Curiously there doesn't seem to be any problem with the nn-inference-template plugin (which comes with anira 0.1.0 if I'm correct). I didn't have the time to investigate further. Will keep you updated if I find the source of the problem.

faressc commented 1 month ago

Hi there, Thanks for checking - I am very curious to find out more! You might also try updating the anira version of the nn-inference-template and see if that causes the same crashes. Anyway, thanks for your debugging already. Unfortunately, I cannot help with debugging since I do not have a Windows system.

mchagneux commented 1 month ago

The problems seems to be directly related to the semaphore. I pulled the latest version of the anira submodule in nn-inference-template, and the problem was still there, unless I set ANIRA_WTH_SEMAPHORE to OFF. In this latter case the CPU usage is very reasonable (sub 20%).

faressc commented 1 month ago

Do I understand it correctly, that the version anira v0.1.0 does not have the problem (in both nn-inference-template and buildt-in juce-plugin-example)?

mchagneux commented 1 month ago

Yes, from what I've seen:

mchagneux commented 1 month ago

I didn't test 0.1.0 with juce-plugin-example, only in nn-inference-template.

mchagneux commented 1 month ago

Actually the problem appears / disappears simply by swapping the anira.dll file from the different versions in the executable folder.

faressc commented 1 month ago

Ok, thank you! We will investigate this further in the next days and let you know when we think to have found a fix. In the meantime it might be best for you to use anira v0.1.2 with the ANIRA_WITH_SEMAPHORE set to OFF. Just for the record, anira v0.1.0 uses semaphores by default - so it must be the implementation of the option without semaphores that caused the bug in the semaphore version...

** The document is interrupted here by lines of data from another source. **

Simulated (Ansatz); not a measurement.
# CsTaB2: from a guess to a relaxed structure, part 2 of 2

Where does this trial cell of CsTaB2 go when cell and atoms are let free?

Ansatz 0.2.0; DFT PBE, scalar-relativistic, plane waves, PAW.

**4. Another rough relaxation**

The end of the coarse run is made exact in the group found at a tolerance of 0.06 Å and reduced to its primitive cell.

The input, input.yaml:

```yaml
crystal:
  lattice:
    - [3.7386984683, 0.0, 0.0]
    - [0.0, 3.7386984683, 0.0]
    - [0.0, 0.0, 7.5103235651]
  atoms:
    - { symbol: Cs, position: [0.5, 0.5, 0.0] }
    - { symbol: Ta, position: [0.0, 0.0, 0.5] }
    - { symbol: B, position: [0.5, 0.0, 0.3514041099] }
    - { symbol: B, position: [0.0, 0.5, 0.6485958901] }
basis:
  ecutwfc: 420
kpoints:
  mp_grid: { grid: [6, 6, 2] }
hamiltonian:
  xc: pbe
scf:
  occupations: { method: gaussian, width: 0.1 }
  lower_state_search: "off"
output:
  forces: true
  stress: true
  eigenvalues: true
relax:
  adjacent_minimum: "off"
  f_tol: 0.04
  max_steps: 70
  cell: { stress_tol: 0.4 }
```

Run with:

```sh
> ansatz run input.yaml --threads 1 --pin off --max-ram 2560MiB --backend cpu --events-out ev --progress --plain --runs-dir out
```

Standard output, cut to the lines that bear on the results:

vackva commented 1 month ago

I just confirmed the issue reported by @mchagneux with the MSVC compiler and generator. I traced the bug to commit 30abde5.

vackva commented 1 month ago

I resolved the issue by reverting timeForExit to the original value of 1 millisecond in InferenceThread.cpp:

void InferenceThread::run() {
    // std::chrono::microseconds timeForExit(500); // new value since 0.1.1
    std::chrono::milliseconds timeForExit(1); // value used until 0.1.0
    ...
}

It appears that using std::chrono::microseconds is causing issues when multiple threads are active. However, when limiting the number of threads to 5 (out of 24 available), std::chrono::microseconds worked without issues.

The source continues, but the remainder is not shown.